Creamy loaded baked potato soup garnished with cheese and green onions

Comforting Loaded Baked Potato Soup

Why Make This Recipe

Comforting Loaded Baked Potato Soup is perfect for chilly days when you need something warm and satisfying. This soup is creamy, rich, and packed with flavor, making it a favorite for families. It’s easy to make and uses simple ingredients that you probably have at home. Enjoy this dish as a meal on its own or as a comforting side.

How to Make Comforting Loaded Baked Potato Soup

Ingredients

  • 4 large russet potatoes, scrubbed and diced
  • 4 cups chicken broth or vegetable broth
  • 1 medium onion, diced
  • 3 cloves garlic, minced
  • 1 cup heavy cream
  • 1 cup sharp cheddar cheese, shredded
  • 1/2 cup sour cream
  • 4 slices bacon, cooked and crumbled
  • 1/4 cup green onions, chopped
  • Salt and pepper to taste
  • 2 tablespoons olive oil
  • 1 teaspoon dried thyme
  • 1/2 teaspoon smoked paprika

Directions

  1. Heat olive oil in a large pot over medium heat. Add the diced onion and sauté for 5 to 7 minutes until it is soft and translucent. Stir in the minced garlic and cook for 1 minute until it smells great.

  2. Add the diced potatoes to the pot along with chicken or vegetable broth. Stir in dried thyme, smoked paprika, salt, and pepper. Bring the mixture to a boil, then lower the heat to a simmer and cook for 15 to 20 minutes until the potatoes are fork-tender.
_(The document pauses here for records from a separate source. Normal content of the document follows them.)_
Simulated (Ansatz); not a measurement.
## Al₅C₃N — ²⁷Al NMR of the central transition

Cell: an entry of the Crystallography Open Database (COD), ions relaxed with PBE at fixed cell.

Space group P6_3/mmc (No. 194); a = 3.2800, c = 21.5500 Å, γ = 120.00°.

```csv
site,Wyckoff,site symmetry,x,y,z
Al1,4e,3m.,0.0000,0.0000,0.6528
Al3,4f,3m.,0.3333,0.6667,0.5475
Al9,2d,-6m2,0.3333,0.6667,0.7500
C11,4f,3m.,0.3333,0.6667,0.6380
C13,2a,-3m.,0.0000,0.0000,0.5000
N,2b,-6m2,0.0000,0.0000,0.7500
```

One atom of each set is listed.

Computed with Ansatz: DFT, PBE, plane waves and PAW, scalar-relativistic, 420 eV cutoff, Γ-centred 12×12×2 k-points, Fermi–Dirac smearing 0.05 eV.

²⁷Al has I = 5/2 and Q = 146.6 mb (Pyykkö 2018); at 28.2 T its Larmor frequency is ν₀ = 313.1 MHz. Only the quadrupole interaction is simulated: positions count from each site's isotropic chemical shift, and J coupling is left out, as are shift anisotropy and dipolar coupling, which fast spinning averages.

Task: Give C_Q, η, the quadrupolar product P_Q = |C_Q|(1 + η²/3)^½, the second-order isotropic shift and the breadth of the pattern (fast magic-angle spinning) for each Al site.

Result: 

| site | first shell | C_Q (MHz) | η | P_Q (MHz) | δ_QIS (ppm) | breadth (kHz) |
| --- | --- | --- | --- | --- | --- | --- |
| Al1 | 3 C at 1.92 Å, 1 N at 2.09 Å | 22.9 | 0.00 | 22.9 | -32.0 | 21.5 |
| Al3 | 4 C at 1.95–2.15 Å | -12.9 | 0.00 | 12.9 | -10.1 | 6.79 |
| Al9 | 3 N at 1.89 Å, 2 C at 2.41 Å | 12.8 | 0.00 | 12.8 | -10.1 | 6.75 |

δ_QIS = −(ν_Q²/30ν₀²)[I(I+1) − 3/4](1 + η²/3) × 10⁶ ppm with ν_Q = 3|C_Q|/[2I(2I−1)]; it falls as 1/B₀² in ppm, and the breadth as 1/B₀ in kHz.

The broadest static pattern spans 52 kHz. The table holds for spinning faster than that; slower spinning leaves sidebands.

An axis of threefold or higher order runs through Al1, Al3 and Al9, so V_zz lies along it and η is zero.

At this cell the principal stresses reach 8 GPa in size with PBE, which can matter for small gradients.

  3. Once the potatoes are tender, use an immersion blender to blend the soup until it is smooth or slightly chunky, based on your preference. Or, carefully transfer the soup to a stand blender in batches to blend until smooth.

  4. Stir in the heavy cream, shredded cheddar cheese, and sour cream. Keep cooking over low heat until the cheese melts completely and the soup is hot, about 5 minutes. Taste the soup and adjust the seasoning if needed.

  5. Ladle the soup into serving bowls. Before serving, top each bowl with crumbled bacon, extra shredded cheese, and chopped green onions.

How to Serve Comforting Loaded Baked Potato Soup

Serve this soup hot in bowls. You can add some crusty bread on the side for dipping. Garnishing each bowl with crumbled bacon, shredded cheese, and green onions makes it even more appealing.

How to Store Comforting Loaded Baked Potato Soup

To store leftovers, cool the soup completely, then place it in an airtight container. Keep it in the fridge for up to 3 days. If you want to store it for a longer time, you can freeze it for up to 3 months. Make sure to leave some space in the container, as the soup will expand when frozen.

Tips to Make Comforting Loaded Baked Potato Soup

  • For a thicker soup, blend more of the potato mixture. If you prefer it thinner, add more broth.
  • You can use other types of cheese for different flavors. Try using gouda or pepper jack for a twist.
  • If you want a smoky flavor without using bacon, consider adding smoked sausage or using a bit more smoked paprika.

Variation

You can turn this soup into a loaded vegetable soup by adding vegetables like broccoli, carrots, or corn. Just sauté them with the onions and garlic before adding the potatoes and broth.

FAQs

Q: Can I make this soup vegetarian?
A: Yes, just use vegetable broth and skip the bacon. You can also add more veggies for extra flavor.

Q: Can I use different potatoes?
A: While russet potatoes work best for this recipe, you can also use Yukon gold or red potatoes. Just adjust the cooking time if necessary.

Q: How can I make it lighter?
A: Substitute heavy cream with half-and-half or milk, and reduce the amount of cheese and sour cream. You will still get a creamy texture but with fewer calories.